Monster mothers have been a staple of dramatic literature since the Greeks named her “Medea.” Reflecting on the damage done to children by compulsively needy, self-serving mothers in more modern plays as “The Silver Cord” by Sidney Howard, “Gypsy” by Arthur Laurents, and “The Glass Menagerie” by Tennessee Williams, we glimpse only a tip of the matriarchal iceberg.
Whereas the above are somewhat remote biographical and fictional examples of motherhood gone off the rails, the central character who presides over Rob Urbinati’s new and gripping play “Mama’s Boy” is perhaps the most insightful portrait of manipulative motherhood in recent times.
Marguerite Oswald is the mother of Lee Harvey Oswald, the young man accused of assassinating President John F. Kennedy in 1963. Urbinati’s play provides us with his speculations (based on reports) about the love-hate relationship between Marguerite and her youngest son, Lee. As played by a brilliant Betsy Aidem, Marguerite is a relentless dynamo, the proverbial steel magnolia. Through two absorbing acts, she is a feverishly motivated woman with a mission.
That mission begins right after Lee’s murder soon after his arrest. The play opens as Marguerite, carrying a large briefcase, appears before an audience in Town Hall, New York City, where she feels compelled to present a compassionate portrait of her son. This also shows Marguerite’s own speculations (what she calls evidence) that will implicate the United States government and the FBI in the assassination.
While the play is framed by Marguerite’s impassioned address to the audience (us) with questions supplied by an unseen interviewer (Boyd Gaines), the remainder of Act I regresses to 1962 and Fort Worth, Texas, where Lee (Michael Goldsmith) has just returned from the Soviet Union, where he lived from 1959 to 1962 with his wife, Marina (Laurel Casillo), and their infant child.
Marguerite is not openly hostile toward the pretty red-haired Marina, but her brittle comments and barely concealed condescension indicates her disapproving attitude toward this woman whom she perceives instantly as a rival for her son’s affection. It’s easy for us to see how conflicted a son Lee is, as bits of exposition provide us with the reasons why Marguerite’s other two sons, the married Robert (Miles G. Jackson) and John (unseen), are now estranged.

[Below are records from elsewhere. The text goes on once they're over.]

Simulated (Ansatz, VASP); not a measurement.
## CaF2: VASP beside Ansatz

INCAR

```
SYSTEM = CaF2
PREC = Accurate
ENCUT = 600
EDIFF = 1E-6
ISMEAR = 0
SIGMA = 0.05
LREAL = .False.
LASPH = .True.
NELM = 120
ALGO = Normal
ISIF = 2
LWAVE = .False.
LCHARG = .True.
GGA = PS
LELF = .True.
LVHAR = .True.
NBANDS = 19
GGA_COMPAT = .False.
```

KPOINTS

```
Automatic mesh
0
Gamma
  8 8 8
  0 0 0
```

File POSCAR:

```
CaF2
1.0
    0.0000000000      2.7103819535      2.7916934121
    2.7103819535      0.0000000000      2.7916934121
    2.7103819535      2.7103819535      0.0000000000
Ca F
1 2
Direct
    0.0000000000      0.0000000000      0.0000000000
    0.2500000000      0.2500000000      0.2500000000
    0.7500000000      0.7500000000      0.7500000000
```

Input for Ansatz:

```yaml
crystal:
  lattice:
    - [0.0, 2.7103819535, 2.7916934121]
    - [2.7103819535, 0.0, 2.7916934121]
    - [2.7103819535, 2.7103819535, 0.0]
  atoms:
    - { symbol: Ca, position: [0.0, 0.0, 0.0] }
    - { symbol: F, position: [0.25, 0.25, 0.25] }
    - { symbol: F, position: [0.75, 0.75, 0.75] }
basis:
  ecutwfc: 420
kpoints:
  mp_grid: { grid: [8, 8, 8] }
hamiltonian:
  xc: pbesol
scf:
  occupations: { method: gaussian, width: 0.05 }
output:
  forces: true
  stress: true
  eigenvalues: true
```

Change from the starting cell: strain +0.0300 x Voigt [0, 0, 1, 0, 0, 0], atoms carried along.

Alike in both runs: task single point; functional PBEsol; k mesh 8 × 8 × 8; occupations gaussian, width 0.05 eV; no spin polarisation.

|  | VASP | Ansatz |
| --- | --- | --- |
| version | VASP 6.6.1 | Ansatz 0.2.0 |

It quickly becomes apparent why Robert has stayed away from his mother (“I hate her”) but very cautiously pays a visit to her home in an attempt to reconnect with the brother whose actions have mystified him. We learn that Lee’s two older brothers were sent to an orphanage soon after their father had died, while Lee, the youngest, was kept at home and, as we are told, slept in the same bed with his mother. In a brief scene in which Marguerite asks Lee to dance with her, we can see the how Lee is tortured by long repressed feelings that Marguerite quite deviously has instigated.
The play, under David Saint’s skillful direction, intensifies and builds incrementally as Lee unwittingly begins to respond more desperately and despairingly to his mother’s interfering and influencing. He has also found himself once again in a country he claims to hate now even more than he does the Soviet Union.
Unsettled and more embittered by his own life and oddly angered by Marina’s gradual adjustment even after they have found a place of their own, Lee becomes abusive. Not surprising that Marguerite tracks them down and keeps meddling in their affairs. At almost every turn of events, we get to hear about the sacrifices she made for her boys and how she cannot understand their ingratitude.
Aidem, who has appeared notably at George Street in “God of Carnage” and “Jolson Sings Again,” reveals Marguerite as a complicated mother who is not a quitter but is able to valiantly withstand what she sees as unjustified resentment. She does the almost impossible by making us empathize with this woman who will neither admit defeat to anyone nor permit herself to desert the sons who have disowned her.
Goldsmith is terrific as the conflicted Lee whose inner demons will never allow him to completely sever the tormenting love he feels for his mother nor will they allow him to address the guilt he feels for his increasingly brutish behavior to Marina. The play also follows the path that Marina takes from being an outsider in a strange land to a woman suddenly forced to face a tragic reality. Jackson is more than credible as the easy-going Robert, who finds himself unwittingly drawn back into the quagmire created by his mother and his disillusioned and desolate brother.
The play has been given a visually impressive production. Its numerous locations, including a home, apartment, motel, police and court buildings, New York’s Town Hall, and a cemetery, have been masterfully designed by Michael Anania to come into view on a revolving stage. With the added enhancement of locale-specific projections designed by Michael Clark and the excellent lighting design by Ken Billington, “Mama’s Boy” achieves its goal to be both a provocative study in familial disharmony and a startling consideration of domestic events behind a national tragedy.
Mama’s Boy, George Street Playhouse, 9 Livingston Avenue, New Brunswick. Through November 6, Tuesdays through Saturdays, 8 p.m., Sundays, 7 p.m., matinees, Thursdays and Sundays, 2 p.m. $17 to $66. 732-246-7717 or GSPonline.org.